Wednesday, January 17, 2024

CD Odyssey Disc 1705: The Charlatans

This next album is one of the first in what no doubt will be a series of “albums Sheila found for me while thrifting”. Sheila has been an ace thrifter for years (you can read her awesome fashion blog here). Recently she’s taken up a bit of whimsical thrifting for me in the bargain CD rack. They usually cost only a dollar, so even when it is a miss, the outlay is minimal.

The exploration is good fun and I am loving it, but don’t expect a review of everything that comes home. To make it to the blog, they need to be worth a full three listens minimum. This next band succeeded in clearing the bar, so here you go.

Disc 1705 is…Tellin’ Stories EP

Artist: The Charlatans

Year of Release: 1997

What’s up with the Cover? A pretty woman sitting on a chair which is artfully placed to ensure this blog entry remains safe for decent reg’lar folks. This cover is considerably superior to the full album version, which features the four giant heads of the band.

According to the interwebs, the pretty woman in question is Christine Keeler, who was famous for her involvement in the Profumo Affair scandal of 1960s England. This makes the title of the album that much more appropriate.

How I Came To Know It: Sheila bought me this from a thrift shop in a small BC town called Powell River. Who owned it before me? We shall never know, dear reader.

How It Stacks Up: This is my only Charlatans album, so it can’t stack up.

Rating: 2 stars

My biggest challenge with rock music from this era is the overly rich production, and “Tellin’ Stories” has this in spades. There is a lot going on, with guitar and organ both working away diligently on the melody. The arrangement of the instruments is complementary, but they are by no means taking turns – they’re going at the same time, and finding windows between the notes to call and answer.

This is intentional, and very much a feature of the sound. This era of British rock has a fair bit of this sound, which is saturated with a bit of prog-adjacent groove. It’s better for driving than dancing, with a restless “go forth!” quality that propels each track forward.

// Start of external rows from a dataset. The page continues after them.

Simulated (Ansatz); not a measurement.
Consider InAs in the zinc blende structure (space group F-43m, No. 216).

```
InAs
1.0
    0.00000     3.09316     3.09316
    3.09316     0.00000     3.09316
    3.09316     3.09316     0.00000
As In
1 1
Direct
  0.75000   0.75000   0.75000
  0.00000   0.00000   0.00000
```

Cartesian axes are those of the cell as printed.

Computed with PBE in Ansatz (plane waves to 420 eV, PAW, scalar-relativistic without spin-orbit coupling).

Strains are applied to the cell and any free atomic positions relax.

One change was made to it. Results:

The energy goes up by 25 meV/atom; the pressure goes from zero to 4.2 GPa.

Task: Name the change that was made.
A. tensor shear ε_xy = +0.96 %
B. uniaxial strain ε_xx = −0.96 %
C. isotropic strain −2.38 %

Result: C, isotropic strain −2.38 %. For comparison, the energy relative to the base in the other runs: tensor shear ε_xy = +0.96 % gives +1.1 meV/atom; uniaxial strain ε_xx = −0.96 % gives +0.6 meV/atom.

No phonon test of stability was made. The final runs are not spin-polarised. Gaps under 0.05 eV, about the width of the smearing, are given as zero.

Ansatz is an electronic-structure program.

I don't have a lot of this type of music in my collection, and while I'd like to say it reminds me a bit of Oasis and a bit of Blur, the truth is I don't know very much about either of those bands. There was a stretch where I thought I heard vestiges of the Canadian band Grapes of Wrath but mostly because the vocals of Charlatan’s Tim Burgess has that same high airy quality of the Grapes of Wrath’s harmonies. On the lighter production of “Keep it to Yourself” he even has the same jangle of the Canadian band, but most of the time it is British alt-pop not Canadian folk-rock.

All the tunes on the Tellin’ Stories EP have an urgent, even frantic crosstown traffic quality to them. The music feels very urban, crossing over itself with the same seamless flow of a busy downtown intersection. Nobody trips on anyone else, and everyone in the band knows where they’re going, but I found a bit crowded nonetheless. Maybe it just the country boy in me, but I longed for just a little more elbow room, musically speaking.

There is a part of me that thinks if I had the full album I might better immerse myself in the experience, but with only four songs and 17 minutes of music it was over while I was still trying to wrap my head around it. I can see why this band is well-loved, but it just wasn’t for me, at least in such a limited listening opportunity.